The adventures of a fourth grade teacher in East Central Illinois.

Archive for August, 2015

The Homework Menu

For the past four years, I have struggled with homework in my classroom. (And if Bill Waterson’s Calvin and Hobbes is any indicator, I’m not the only one! Click the image for many more related comics.)

Not assigning it; that has always been easy: give 25 students a copy of a math assignment and tell them it is due the next day. And not grading it; homework is practice, so it doesn’t need an actual grade. I just check it for completion, give it a star, and return it to the students.

No, the struggle has been more of an existential one: why? Why give homework? The students who need the extra practice tend to be the ones least likely to do it. The students who don’t need the practice tend to be the ones who do it, anyway. So why am I doing it? To communicate with parents? Surely there is a better way for me to do that!

There is only one kind of homework that has been an exception to this: reading. I tell my students on the very first day of school that they will have reading homework every single night. That assignment is to read for at least 25 minutes independently. Sure, I still have students who struggle with reading and will try to avoid doing it because it is a difficult task, but most of them are willing to read at home and most of their parents are willing to support this.

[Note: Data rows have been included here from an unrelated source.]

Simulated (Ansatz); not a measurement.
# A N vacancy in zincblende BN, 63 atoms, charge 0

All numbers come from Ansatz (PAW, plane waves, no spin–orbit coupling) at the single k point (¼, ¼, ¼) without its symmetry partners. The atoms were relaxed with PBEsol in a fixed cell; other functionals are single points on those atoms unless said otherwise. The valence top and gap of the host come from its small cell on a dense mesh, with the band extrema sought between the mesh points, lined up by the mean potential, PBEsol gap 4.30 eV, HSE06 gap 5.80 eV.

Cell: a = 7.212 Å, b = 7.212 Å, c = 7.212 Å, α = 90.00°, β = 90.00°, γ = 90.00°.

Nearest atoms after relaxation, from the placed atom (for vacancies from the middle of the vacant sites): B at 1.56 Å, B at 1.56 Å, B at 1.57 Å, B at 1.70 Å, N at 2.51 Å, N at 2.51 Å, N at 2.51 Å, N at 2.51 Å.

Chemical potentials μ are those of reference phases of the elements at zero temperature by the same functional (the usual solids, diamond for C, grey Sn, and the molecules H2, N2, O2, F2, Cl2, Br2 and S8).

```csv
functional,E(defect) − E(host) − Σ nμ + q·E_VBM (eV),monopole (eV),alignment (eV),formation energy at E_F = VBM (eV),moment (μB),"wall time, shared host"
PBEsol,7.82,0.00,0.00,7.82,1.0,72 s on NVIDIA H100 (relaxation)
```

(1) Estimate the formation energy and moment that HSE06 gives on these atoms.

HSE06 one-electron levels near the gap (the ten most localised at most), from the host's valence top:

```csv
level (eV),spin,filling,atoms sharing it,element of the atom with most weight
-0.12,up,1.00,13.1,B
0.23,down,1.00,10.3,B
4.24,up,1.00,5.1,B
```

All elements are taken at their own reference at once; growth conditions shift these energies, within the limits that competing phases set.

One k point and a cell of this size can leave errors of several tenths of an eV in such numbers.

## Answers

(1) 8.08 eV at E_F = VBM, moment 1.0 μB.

But for the other traditional math homework assignments? I wasn’t buying into it and my students and their families weren’t buying into it either. Then I started paying attention to what other teachers were saying and what other families were saying. And then I decided to look into the research. (Did you know that there are people who have dedicated their lives to researching the value and effect of homework?) Here are some things I learned in my research:

  • While there is generally a correlation between homework completion and student achievement, that correlation is much greater in grades 7-12 than it is in grades K-6
  • Homework is often a source of tension between schools and homes
  • The most effective homework provides students with differentiated choices

(Most of these points have been drawn from Cooper, Robinson, and Patall’s 2006 meta-analysis of homework research from 1987-2003 published in Review of Educational Research, Spring 2006, Vol. 76, No. 1, pp. 1–62.)

So over the summer I began to reimagine homework in my classroom. I began to ask myself what I would like to see if I had children who were in school. I talked to friends whose children have struggled with homework and those whose children have not. I read what other teachers were doing. I thought about what would work well for me. And then I began to draft some ideas. I shared these with others, got more input, and revised and edited. What I came up with what a concept I am calling the Homework Menu.

When I go to a restaurant, I sit down at the table and find my utensils already there. If there isn’t a menu on the table, the server hands it me. Usually, though, there is already a menu there and the first thing I am brought is a glass of water. If the server doesn’t bring a glass of water, he or she asks me what I would like to drink before anything else. Then I am given time to peruse the menu before ordering. I don’t take one of everything, nor do I always get the same thing. (As much as I love bacon cheeseburgers, sometimes I am really in a mood for a chicken wrap or a pasta dish!)

How does this apply to homework?

Well, the first thing my students need are the tools to complete the tasks. This may be access to an online learning site or a book to bring home or a project assignment sheet to work on. It may be a math reference sheet or a set of manipulatives they can use at home. I want to make sure that they have the right utensils.

Then my students need a drink. What is the one thing that they are expected to do every day? What is the thing that should just be a natural reflex? What should be habitual? Reading! A minimum of 25 minutes each day. What can they read? Oh, the list is endless, but it includes trade paperbacks, informational texts, websites, newspapers, graphic novels, comic books, magazines, subtitles on television shows or movies… I could go on and on. There are so many different things they can read! The most important thing is to read every single day.

Once they have read (or planned their reading), they need to pick something that they want to work on that they know will help them. Maybe it is something they love doing, such as math on Front Row, Prodigy, or XtraMath. Maybe they want to check out Khan Academy. Maybe they love doing worksheets and have asked for one. Or maybe they have a story they are writing or an ongoing research project they’d like to work on at home. Then again, maybe my student has a 60-minute soccer practice after school and that is a worthy activity that encourages team work, cooperation, problem solving, and physical activity. Another student may have piano lessons. The fine arts are an important part of a student’s learning. Instead of me telling every student that they must do the same thing as everyone else, I am giving them choices. (And yes, if I notice that a particular student needs to spend some extra time on a very particular skill or concept, then I will strongly suggest to that student and his/her parents that that be the homework focus.)

The overall goal here is for my students to be empowered to make decisions that will help them improve their own learning. I want their time working away from school to be worthwhile and valuable. I want parents to know what we are doing and know how they can support their student’s learning. I want to keep the lines of communication open and the tension between the school and the home nonexistent.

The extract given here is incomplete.